2. Smart agriculture
Large industrial farms can better integrate predictive analytics with 5G technology, which enables data aggregation. Analytics software creates models and forecasts to help farmers make decisions based on past and present data on conditions (e.g., soil moisture and pesticide use). Analytics will become more accurate as 5G enables denser, real-time data, maximizing farm production and efficiency.
3. Smart City
5G will significantly improve Smart City services related to public safety and security. Real-time analysis of video recordings from public places coupled with biometric software will allow for the rapid identification of dangerous situations and the automatic alerting of authorities in situations such as a car accident or a terrorist attack.

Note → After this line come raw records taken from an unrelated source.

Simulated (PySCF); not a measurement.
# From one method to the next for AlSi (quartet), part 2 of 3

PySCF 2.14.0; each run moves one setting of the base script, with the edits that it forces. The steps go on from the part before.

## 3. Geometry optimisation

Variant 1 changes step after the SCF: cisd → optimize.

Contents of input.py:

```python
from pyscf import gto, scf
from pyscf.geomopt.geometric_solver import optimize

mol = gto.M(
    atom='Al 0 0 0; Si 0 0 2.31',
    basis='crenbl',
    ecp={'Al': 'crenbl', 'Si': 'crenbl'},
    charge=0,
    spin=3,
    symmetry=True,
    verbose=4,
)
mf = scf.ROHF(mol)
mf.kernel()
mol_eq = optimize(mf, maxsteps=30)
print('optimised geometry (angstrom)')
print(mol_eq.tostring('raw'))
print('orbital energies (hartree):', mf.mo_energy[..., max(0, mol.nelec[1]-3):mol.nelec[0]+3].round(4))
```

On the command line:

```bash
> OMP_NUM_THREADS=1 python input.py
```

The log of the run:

Unlike video surveillance systems in place today, 5G-enabled equipment will be able to be updated live and data management platforms will interconnect various services.
5G connected devices will also be able to be deployed anywhere with mobile network coverage eliminating the need for fixed wiring and will be extended to mobile form factors such as drones and robots.
5G could help create thousands of job opportunities
The current scale and pace of the telecom industry is being driven by “the rapid evolution of new technologies such as AI, Internet of Things (IoT), 5G, advanced data analytics and Edge computing,” according to Deval Singh, business head – telecom, IT& ITeS, media and government, TeamLease Services, media and government. This has led to a shift in the industry’s skill requirements, with a demand for candidates with new-age skills.
By 2023, the advent of 5G will help create 22 million job opportunities worldwide (including 9.5 million in China) and will represent, according to a study conducted by IHS Markit on behalf of Qualcomm, a windfall of $ 3500 billion to all stakeholders (network operators, suppliers of technologies and components, manufacturers of terminals and infrastructure equipment, application developers and content).
The study estimates that the seven major countries involved in 5G development (United States, China, Japan, Germany, Korea, France and the United Kingdom) will collectively invest around $200 billion in the technology each year between 2020 and 2035 (R&D and capex investments)
These investments will initially focus on R&D and network deployment, before gradually moving to applications and services deployment. The U.S. and China are expected to spend $1.2 trillion and $1.1 trillion, respectively, on 5G (R&D and capex) between 2020 and 2035, or 28% and 24% of the global total.
Source your telecom talent from Pentabell
With the development of 5G, more and more companies will be forced to choose between outsourcing and hiring. That’s why it’s important to consider the pros and cons of using external service providers.
The advantages of outsourcing
By using external service providers, freelancers or even experienced SMEs, you avoid all the legal constraints linked to the recruitment of employees: employment contract, declaration of employment, salary slip… You also avoid the threshold effects that may occur following an increase in your workforce.
Moreover, hiring an employee involves a series of costs that go far beyond the simple salary. Computer equipment, tools and a company car, for example, are your responsibility. These costs will be fully covered by your provider if you use outside talent.
Another benefit of outsourcing is having immediate access to specific skills or technologies that would be difficult to obtain in-house. You can get the right resources for all your needs from a specialized provider without having to make a large investment in training.
Finally, sourcing from an experienced staffing firm means greater flexibility and responsiveness: you get exactly what you need, when you need it. That’s a critical asset for dealing with the labor market disruptions caused by 5G.
Sourcing external service providers: a must in the telecom sector
IT project manager, CIO, PMO, technical director ……: as an operational person in the telecom sector, you are constantly looking for specific resources and skills that must be delivered with precision.
You can be sure that by contacting an outsourcing specialist, you will benefit from the expertise of a professional who perfectly meets the needs you have defined. In addition, you will receive comprehensive project management assistance, allowing you to securely bring in the right resources at the right time.
With over 17 years of expertise in the field of Recruitment, Payroll, Consulting and Technical Assistance. Pentabell will help you find the best consultants and meet all your needs.
Our international headhunters will help you find the right skills in the shortest possible time. We have several job opportunities in the telecom field available on our website as well as we are currently recruiting specialized talent in 5G.
The development of 5G is expected to significantly boost the job market in many industries. Telecommunications companies, in particular, will have significant recruitment needs to meet very specific assignments. External talent sourcing is therefore the ideal solution to quickly identify the right skills for new 5G jobs.